Tuesday, October 26, 2010

Reading

Earlier, a mom of two girls in the uniform of their private (Christian) school got my help deciding if Patterson's Angel Experiment would be appropriate for the younger girl. I began with the usual: Well, YA includes books for kids in grades 6 to 12, so it covers a lot of ground. Then we moved to: Let's see what some reviews say. Turns out most said grade 7, and I also read buzz words like suspense, thriller, action, and even "graphic laboratory scenes" just to be sure I wasn't leading the mom astray. She said, Oh, that's fine as long as it's not . . . you know. Which I guess means sex?

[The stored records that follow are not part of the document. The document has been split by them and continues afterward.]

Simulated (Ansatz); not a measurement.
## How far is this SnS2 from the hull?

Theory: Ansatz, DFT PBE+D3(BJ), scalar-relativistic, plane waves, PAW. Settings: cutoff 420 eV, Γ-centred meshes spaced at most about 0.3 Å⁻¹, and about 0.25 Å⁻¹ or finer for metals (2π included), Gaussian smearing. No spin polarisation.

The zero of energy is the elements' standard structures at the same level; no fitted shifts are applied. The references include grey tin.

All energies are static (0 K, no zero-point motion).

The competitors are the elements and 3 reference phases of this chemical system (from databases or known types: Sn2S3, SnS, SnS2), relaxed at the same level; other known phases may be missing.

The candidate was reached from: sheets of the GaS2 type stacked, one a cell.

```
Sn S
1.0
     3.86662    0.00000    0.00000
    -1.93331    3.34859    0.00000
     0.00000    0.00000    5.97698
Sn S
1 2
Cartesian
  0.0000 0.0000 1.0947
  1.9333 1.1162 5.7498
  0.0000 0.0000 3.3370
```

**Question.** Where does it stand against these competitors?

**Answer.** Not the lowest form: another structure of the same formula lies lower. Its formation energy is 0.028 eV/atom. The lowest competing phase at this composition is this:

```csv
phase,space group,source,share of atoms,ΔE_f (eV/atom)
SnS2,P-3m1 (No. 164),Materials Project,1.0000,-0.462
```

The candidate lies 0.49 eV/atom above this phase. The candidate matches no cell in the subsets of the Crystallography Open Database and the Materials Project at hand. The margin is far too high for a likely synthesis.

Now, I've got VOYA (June 2010) in front of me, and there's a nice interview with Blake Nelson (whose books I now want to read!). After some discussion of including a sex scene, the interviewer asks "Do you find it sad that our culture is so much more accepting of violence than it is of making love?" To which Nelson replies, "Yeah it's weird, . . . [P]arents let kids play computer games all day where you just shoot Middle Eastern people in the head all day, but then freak out if the same kid reads a book where someone has sex."

Not exactly the situation I'd just had, but similar enough to note it, I think.

1 comment:

MonkeyDogStudio said...

It is kinda weird the way our culture gets SO hung up over sex scenes in literature and movies, but violence is no big deal.